Poignant start to interfaith plenary
The plenary to discuss Christian-Islam relations opened on a poignant note. Bishop Nazir-Ali (Rochester, England), formerly of Pakistan, told the session:``We have just had news that three nuns, Missionaries of Charity, have been killed in the Yemen, so before we begin let us be silent for a moment.'' The deaths, linked by news agencies to Islamic extremists, formed a harsh backdrop to the opening of the plenary session.
The question of Christian-Islamic relations showed up as a key question for Anglicans around the world as Conference planners researched the key issues, Bishop Nazir-Ali told the plenary. ``Nearly every part of the Anglican Communion... said relations with people of other faiths were very important for them,'' he said. Some parts of the Church wanted to discuss interfaith cooperation to tackle issues of international debt or the environment, while for others interfaith dialogue was important, he said.
However, ``Islam and Christianity are both missionary faiths and they find themselves in the same place and at the same time, sometimes in competition with one another, particularly in Africa, in East Asia but in nearly every part of the world.''
Bishop Nazir-Ali reminded the plenary of the long history of Christian-Islam relations: ``The Prophet himself had very close relationships with Christians and Jews; some were among his closest friends and colleagues. The Koran, the holy book of the Muslims, is full of references to figures in the Bible and to figures in Christian history.
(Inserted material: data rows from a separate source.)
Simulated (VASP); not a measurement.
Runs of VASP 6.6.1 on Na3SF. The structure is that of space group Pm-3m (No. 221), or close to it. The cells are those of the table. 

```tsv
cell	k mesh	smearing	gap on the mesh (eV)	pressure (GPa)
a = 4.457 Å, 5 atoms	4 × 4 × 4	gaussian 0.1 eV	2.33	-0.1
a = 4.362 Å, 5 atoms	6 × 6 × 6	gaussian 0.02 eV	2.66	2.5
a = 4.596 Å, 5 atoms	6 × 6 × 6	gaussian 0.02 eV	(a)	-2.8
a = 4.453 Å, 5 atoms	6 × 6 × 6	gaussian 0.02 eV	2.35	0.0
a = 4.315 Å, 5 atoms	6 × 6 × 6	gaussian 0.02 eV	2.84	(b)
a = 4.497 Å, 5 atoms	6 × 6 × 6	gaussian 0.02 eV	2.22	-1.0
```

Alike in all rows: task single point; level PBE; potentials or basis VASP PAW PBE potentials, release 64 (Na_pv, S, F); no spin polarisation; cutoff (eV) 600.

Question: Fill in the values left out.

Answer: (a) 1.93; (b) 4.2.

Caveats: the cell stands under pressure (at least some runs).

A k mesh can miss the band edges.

``If there has been such a long history of co-existence and cooperation in culture and learning and political life, what then has gone wrong?'' he asked. The rise of Islamic fundamentalism was a key factor, Bishop NazirAli added. Fundamentalism had grown, he suggested, as a reaction to colonialism, corrupt leaders, the failure of capitalism and civil wars. The plenary also heard stories of bishops from Africa, Asia, Britain and the Middle East.